Name Disambiguation
Mix.install([
{:akin, "~> 0.1.8"}
])
Match
UNDER DEVELOPMENT
Identity is the challenge of author name disambiguation (AND). The aim of AND is to match an author’s name to that author when the author appears in a list of many authors. Complexity arises from homonymity (many people with the same name) and synonymity (when one person uses different forms/spellings of their name in publications).
Given the name of an author which is divided into the given, middle, and family name parts (i.e. “Virginia”, nil, “Woolf”) and a list of possible matching author names, find and return the matches for the author in the list. If initials exist in the left name, a separate comparison is performed for the initals and the sets of the right string.
If the comparison metrics produce a score greater than or equal to 0.9, they considered a match and returned in the list.
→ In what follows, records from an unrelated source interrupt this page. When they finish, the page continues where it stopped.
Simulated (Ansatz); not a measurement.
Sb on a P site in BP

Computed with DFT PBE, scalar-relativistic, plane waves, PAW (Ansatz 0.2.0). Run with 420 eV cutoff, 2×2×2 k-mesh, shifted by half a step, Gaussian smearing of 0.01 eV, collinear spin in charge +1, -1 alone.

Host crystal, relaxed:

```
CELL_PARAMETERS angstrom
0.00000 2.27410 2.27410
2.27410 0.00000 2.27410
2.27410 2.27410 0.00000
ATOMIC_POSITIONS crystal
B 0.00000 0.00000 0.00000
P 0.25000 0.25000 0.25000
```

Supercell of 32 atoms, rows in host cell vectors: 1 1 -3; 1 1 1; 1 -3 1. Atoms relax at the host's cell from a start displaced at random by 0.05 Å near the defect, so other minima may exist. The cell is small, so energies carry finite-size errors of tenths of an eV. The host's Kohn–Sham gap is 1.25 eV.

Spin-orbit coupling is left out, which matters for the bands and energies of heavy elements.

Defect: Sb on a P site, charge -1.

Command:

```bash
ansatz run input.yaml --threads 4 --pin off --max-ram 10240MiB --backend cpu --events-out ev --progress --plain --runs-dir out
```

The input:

We want to find possible matches to the name “V. Woolf”
name = "Virginia Woolf"
in a list of other names
other_names = [
"V Woolf",
"V Woolfe",
"Virginia Woolf",
"V White",
"Viginia Wolverine",
"Virginia Woolfe"
]
The most likely matches are returned.
Akin.match_names(name, other_names)
Use options to require stricter matching.
other_names = [
"Victor Woolf",
"V Woolf",
"V Woolfe",
"Virginia Woolf",
"V White",
"Viginia Wolverine",
"Virginia Woolfe"
]
opts = [match_at: 0.99]
Akin.match_names(name, other_names, opts)
Initials
The results are good even if we only have an initial for part of the name we are disambiguating.
name = "V. Woolf"
Akin.match_names(name, other_names)
Not Perfect
The results are imperfect and can lead to unwanted matches. See how “Victor” fairs.
other_names = [
"Victor Woolf",
"V Woolfe",
"Virginia Woolf",
"V White",
"Viginia Wolverine",
"Virginia Woolfe"
]
Akin.match_names(name, other_names)
opts = [match_at: 0.99, algorithms: ["bag_distance", "jaccard", "jaro_winkler"]]
Akin.match_names(name, other_names, opts)